Original Article: Contently, “The Financial Times on Why They Ditched CPMs For A New Ad Currency: Time Spent.”
The Financial Times announced that it will sell display ads based on the time its audience spends with its content, as opposed to cost per 1,000 impressions (CPM) or clicks, according to Contently.
The FT is perhaps unrivaled — yes, unrivaled — in its ability to stand up to advertisers and say, “We are worth more.” In addition to basking in an 8% year-on-year print and digital subscription increase, the minimum yearly subscription to FT is about $450/year, compared to the minimum New York Times digital subscription of about $169/year.

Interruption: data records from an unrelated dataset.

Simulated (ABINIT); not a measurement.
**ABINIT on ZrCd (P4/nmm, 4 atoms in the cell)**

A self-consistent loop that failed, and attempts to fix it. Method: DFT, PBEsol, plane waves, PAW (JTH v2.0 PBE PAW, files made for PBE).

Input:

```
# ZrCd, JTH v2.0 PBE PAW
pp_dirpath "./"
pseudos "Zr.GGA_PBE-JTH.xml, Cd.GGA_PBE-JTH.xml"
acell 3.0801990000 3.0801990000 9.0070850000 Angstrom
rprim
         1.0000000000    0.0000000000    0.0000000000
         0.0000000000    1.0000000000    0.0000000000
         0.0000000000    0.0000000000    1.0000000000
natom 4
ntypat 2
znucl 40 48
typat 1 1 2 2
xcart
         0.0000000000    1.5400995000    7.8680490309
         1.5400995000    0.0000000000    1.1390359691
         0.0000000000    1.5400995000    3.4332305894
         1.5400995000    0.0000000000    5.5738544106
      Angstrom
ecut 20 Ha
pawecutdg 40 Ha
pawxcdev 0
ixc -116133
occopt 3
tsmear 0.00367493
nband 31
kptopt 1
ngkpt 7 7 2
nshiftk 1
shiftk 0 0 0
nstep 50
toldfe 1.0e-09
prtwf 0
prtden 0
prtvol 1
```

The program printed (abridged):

FT readers, in other words, are consumers of discerning taste. The general laws of Internet media — ever increasing supply of content with a fixed demand leading to lower and lower CPMs — do not apply to the stand-alone universe of FT. So what to do when Chanel’s media buyers start to sniff out a less-quality business broadsheet with higher volume …Business Insider, perhaps? You redefine the metric for success.
FT commercial director of digital advertising Jon Slade tells Contently that FT viewers spend six times more time on the site than other business news sites, and that “one hour is our currency, with a minimum of five seconds of exposure. So we could sell you 720 impressions at five seconds or other lengths of exposure, depending on the total time you would like.”